Use SQL to quickly get information out of Confluence

All too often, speed and results take precedence over learning other (often better) ways of doing things. Such is the case with getting information out of Confluence. Ideally, I would be a whiz at the Reporting plugin and we would have installed all of the Confluence plugins that could be useful to Administrators, regardless of how resource-hungry or insecure they are. But, that ideal world has yet to arrive.

Luckily accessing Confluence’s data model through SQL is pretty easy to do.

The following examples work under SQL Server 2005’s Transact-SQL and should be adaptable for another DBMS.

Some lines may be commented (as indicated by ‘–‘ at the beginning of the line). I’ve left these in to demonstrate how you could further qualify the query.

Be sure to replace ‘your.wiki.com’ with your Wiki’s Base URL as shown in the Admin Console under General Configuration.

Attachments

Identify pages having a large total size of its attachments

SELECT S.spacekey, C.title, SUM(A.filesize) AS TotalSizeOfAttachments FROM attachments A 
INNER JOIN content C ON A.pageid = C.contentid 
INNER JOIN spaces S ON C.spaceid = S.spaceid 
GROUP BY S.spacekey, C.title 
ORDER BY SUM(A.filesize) DESC, S.spacekey, C.title

Identify pages having a large number of attachments

SELECT S.spacekey,
  C.title,
  C.contentid,
  COUNT(*) AS NumberOfAttachmentsOnPage,
  'http://your.wiki.com/pages/viewpageattachments.action?pageId=' +
     CONVERT(VARCHAR(19),C.contentid) + '&sortBy=size' AS ViewURL
FROM attachments A
INNER JOIN content C ON A.pageid = C.contentid
INNER JOIN spaces S ON C.spaceid = S.spaceid
GROUP BY S.spacekey, C.title, C.contentid
ORDER BY COUNT(*) DESC, S.spacekey, C.title, C.contentid

Content

Find content having a particular title

SELECT S.spacekey,
  C.title,
  'http://your.wiki.com/confluence/pages/viewpage.action?pageId=' +
    CONVERT(VARCHAR(10),C.contentid) AS ViewPageURL
FROM content C
LEFT OUTER JOIN spaces S ON C.spaceid = S.spaceid
WHERE C.title LIKE '%All Project Vitals%'
ORDER BY S.spacekey, C.title

 

Identify pages using particular string in content body

This output of this query includes 2 extra columns: one with the URL to view the page and another with the URL to edit the page. (This technique is described here.)
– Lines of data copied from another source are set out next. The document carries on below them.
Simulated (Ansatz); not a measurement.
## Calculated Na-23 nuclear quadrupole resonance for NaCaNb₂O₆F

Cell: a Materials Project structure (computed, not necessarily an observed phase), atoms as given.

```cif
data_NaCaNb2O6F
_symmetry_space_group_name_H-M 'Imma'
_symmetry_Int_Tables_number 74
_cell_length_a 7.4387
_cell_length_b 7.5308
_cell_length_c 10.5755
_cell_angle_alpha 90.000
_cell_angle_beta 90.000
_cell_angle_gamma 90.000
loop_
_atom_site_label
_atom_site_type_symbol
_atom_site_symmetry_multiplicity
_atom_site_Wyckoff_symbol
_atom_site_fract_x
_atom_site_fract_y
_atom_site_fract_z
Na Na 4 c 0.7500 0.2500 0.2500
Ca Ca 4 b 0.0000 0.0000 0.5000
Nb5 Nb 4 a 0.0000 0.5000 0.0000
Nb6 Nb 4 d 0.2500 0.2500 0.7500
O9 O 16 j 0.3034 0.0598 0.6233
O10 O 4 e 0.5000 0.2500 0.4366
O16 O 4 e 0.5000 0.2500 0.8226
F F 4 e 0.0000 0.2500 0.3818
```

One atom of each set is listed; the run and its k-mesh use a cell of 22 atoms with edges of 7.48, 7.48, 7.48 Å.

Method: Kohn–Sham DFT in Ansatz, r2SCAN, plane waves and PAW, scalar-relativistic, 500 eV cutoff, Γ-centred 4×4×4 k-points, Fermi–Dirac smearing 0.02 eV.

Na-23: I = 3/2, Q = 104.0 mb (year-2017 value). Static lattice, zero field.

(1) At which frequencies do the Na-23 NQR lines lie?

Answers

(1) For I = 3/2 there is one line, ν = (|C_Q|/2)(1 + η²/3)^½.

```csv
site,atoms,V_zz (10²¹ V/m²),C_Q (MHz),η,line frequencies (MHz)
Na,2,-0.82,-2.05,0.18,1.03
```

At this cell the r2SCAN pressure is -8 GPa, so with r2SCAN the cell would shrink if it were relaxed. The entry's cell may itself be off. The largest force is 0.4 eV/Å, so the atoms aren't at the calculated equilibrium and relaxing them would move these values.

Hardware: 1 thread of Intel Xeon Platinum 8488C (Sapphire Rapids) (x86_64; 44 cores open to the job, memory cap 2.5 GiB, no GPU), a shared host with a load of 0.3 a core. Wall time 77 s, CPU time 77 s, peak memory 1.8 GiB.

DECLARE @myString1 VARCHAR(20)
DECLARE @myString1Like VARCHAR(30)
SET @myString1 = '{cache'
SET @myString1Like = '%{cache%'

SELECT
  S.spacekey,
  C.title,
  'http://your.wiki.com/pages/editpage.action?pageId=' +
    CONVERT(CHAR(10),C.contentid) AS EditPageURL,
  'http://your.wiki.com/display/' +
    S.spacekey + '/' + REPLACE(C.title,' ','+') AS ViewPageURL,
  --C.creator AS InitialAuthor, C.lastmodifier AS LastChangedBy,
  SUBSTRING(X.body, X.BodyStart1, 60) AS ExcerptFromPageContent
FROM (SELECT
    contentid,
    Body,
    BodyStart1 =
      CASE
        WHEN CHARINDEX(@myString1, body, 1) > 0
        WHEN CHARINDEX(@myString1, body, 1) - 20
      ELSE 0
      END
    FROM bodycontent WHERE body LIKE @myString1Like) AS X
    INNER JOIN content C ON X.contentid = C.contentid
    INNER JOIN spaces S ON C.spaceid = S.spaceid
    WHERE C.content_status = 'current'
    AND S.spacekey IN ('refCPU','refHADCWP','refPRMD')
--AND S.spacekey IN ('lethbridgecc')
ORDER BY 1, 2

 

Identify pages that were updated on a particular day

SELECT C.contentid,
  C.lastmoddate,
  C.lastmodifier,
  C.title,
  S.spacekey
FROM content C
INNER JOIN spaces S ON C.spaceid = S.spaceid
WHERE C.contenttype = 'PAGE'
  AND content_status = 'current'
  AND S.spacekey = 'sandbox'
  AND Year(C.lastmoddate) = 2015
  AND month(C.lastmoddate) = 05
  AND Day(C.lastmoddate) >= 24
ORDER BY 1, 2

 

Notifications

Determine notifications in effect for a particular user

If PAGEID and SPACEID are both null, it’s a daily email, I believe. If only the PAGEID is non-null, it’s a page watch. If only the SPACEID is non-null, it’s a space watch.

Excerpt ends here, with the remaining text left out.